Although the current scheme describes the detection of wind noise using a two-microphone input or one directional microphone input (see below), it would be understood that the scheme can be extended and applied to signals of any kinds to detect uncorrelated noise and generalized to signals of multiple input channels.
FIG. 14A shows a block diagram of an apparatus A200 according to another configuration that may be included, for example, in an implementation of device D10. In this example, bandpass filter 110 receives a microphone signal S200 that is based on a signal as sensed by a directional microphone and produces a corresponding filtered signal S210. The directional microphone may be part of an array R10 as described herein, and/or microphone signal S200 may be processed in a similar manner as described above for channels S10 a, S10 b. Bandpass filter 110 may be configured according to any of the implementations of filters 110 a, 110 b described herein. Energy calculator 130 receives filtered signal S210 and calculates a corresponding energy value V20 (e.g., as described above with reference to difference energy value V10). Comparator 140 produces a detection indication I20, indicating presence or absence of an uncorrelated component, that is based on a relation between a threshold value T1 and energy value V20. Threshold value T1 may be based on an estimate of background energy as described above (e.g., with the energy value V20 being used to update the estimate in place of difference energy value V10 as described herein). In this example, the directional microphone may be positioned to measure a pressure gradient in the surrounding air as caused by an acoustic source. Typically such a directional microphone is implemented to include a single sensor and two or more defined ports that open externally in different directions, such that the sensor receives sound energy essentially only from the directions in which the ports face. The microphone may include a cavity or other acoustic mixing structure between the ports and the sensor, such that the sound energy incident on the sensor is a difference of the sound energies received through the various ports (e.g., such that a signal received equally via the various ports is canceled before reaching the sensor). FIG. 14B shows a block diagram of an implementation A210 of apparatus A200 that includes an implementation of threshold value calculator 160 and comparator 142 as described herein. Apparatus D100 as shown in FIG. 15 may also be configured to include an implementation of apparatus A200 in place of apparatus A100.

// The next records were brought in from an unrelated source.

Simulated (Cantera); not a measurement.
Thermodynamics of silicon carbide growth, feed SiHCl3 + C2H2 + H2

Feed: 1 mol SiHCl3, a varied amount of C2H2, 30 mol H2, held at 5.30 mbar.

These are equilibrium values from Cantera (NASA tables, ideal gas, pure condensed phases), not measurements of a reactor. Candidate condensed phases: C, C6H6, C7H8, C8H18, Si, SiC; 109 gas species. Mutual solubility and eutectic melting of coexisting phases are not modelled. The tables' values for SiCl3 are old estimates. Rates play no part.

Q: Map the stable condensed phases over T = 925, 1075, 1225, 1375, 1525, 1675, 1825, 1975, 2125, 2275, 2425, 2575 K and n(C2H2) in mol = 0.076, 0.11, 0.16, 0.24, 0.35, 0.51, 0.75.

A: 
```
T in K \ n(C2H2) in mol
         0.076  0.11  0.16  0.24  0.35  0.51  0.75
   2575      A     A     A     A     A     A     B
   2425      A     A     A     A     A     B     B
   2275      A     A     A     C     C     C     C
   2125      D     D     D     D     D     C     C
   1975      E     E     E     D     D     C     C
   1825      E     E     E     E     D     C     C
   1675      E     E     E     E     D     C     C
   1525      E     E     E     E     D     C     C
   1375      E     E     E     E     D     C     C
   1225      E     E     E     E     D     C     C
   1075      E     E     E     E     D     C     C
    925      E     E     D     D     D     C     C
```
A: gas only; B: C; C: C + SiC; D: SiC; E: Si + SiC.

The range of disclosed configurations includes apparatus and methods of separating an acoustic signal from a mixture of acoustic signals (e.g., using one or more spatial processing operations). In a telephony application of such a device, the separated acoustic signal may be the voice of the user of the device. The range of disclosed configurations also includes apparatus and methods of controlling a highpass filter to remove a detected uncorrelated noise component (e.g., wind noise). The present disclosure further describes a switching mechanism stage that selects parameter sets for a fixed filtering stage (and possibly for subsequent processing stages) based on the current state of detection indication I10 (e.g., according to an implementation of stage SPS20 as shown in FIG. 13A) and/or on the currently identified user-handset orientation. The fixed filtering stage may be followed by an adaptive blind-source separation or combined beamforming filtering stage (e.g., as discussed above with reference to FIG. 8A).
Applications of a BSS method as described herein may include the implementation of at least one of independent component analysis (ICA), independent vector analysis (IVA), constrained ICA, or constrained IVA. These methods typically provide relatively accurate and flexible means for the separation of speech signals from noise sources. Independent component analysis is a technique for separating mixed source signals (components) which are presumably independent from each other. In its simplified form, ICA operates an “un-mixing” matrix of weights on the mixed signals (for example, multiplying the matrix with the mixed signals) to produce separated signals. The weights are assigned initial values, and then adjusted to maximize joint entropy of the signals in order to minimize information redundancy. This weight-adjusting and entropy-increasing process is repeated until the information redundancy of the signals is reduced to a minimum. Independent vector analysis is a related technique wherein the source signal is a vector source signal instead of a single variable source signal. Because these techniques do not require information on the source of each signal, they are known as “blind source separation” methods. Directional constraints of varying degrees may be combined with such algorithms to obtain constrained ICA and constrained IVA methods. Blind separation problems refer to the idea of separating mixed signals that come from multiple independent sources.
Another widely known technique for linear microphone-array processing is often referred to as “beamforming”. Beamforming techniques use the time difference between channel that results from the spatial diversity of the microphones to enhance a component of the signal that arrives from a particular direction. More particularly, it is likely that one of the microphones will “look” more directly at the desired source (e.g., the user's mouth), whereas the other microphone may generate a signal from this source that is relatively attenuated. These beamforming techniques are methods for spatial filtering that steer a beam towards a sound source, putting a null at the other directions. Beamforming techniques make no assumption on the sound source but assume that the geometry between source and sensors, or the sound signal itself, is known for the purpose of dereverberating the signal or localizing the sound source.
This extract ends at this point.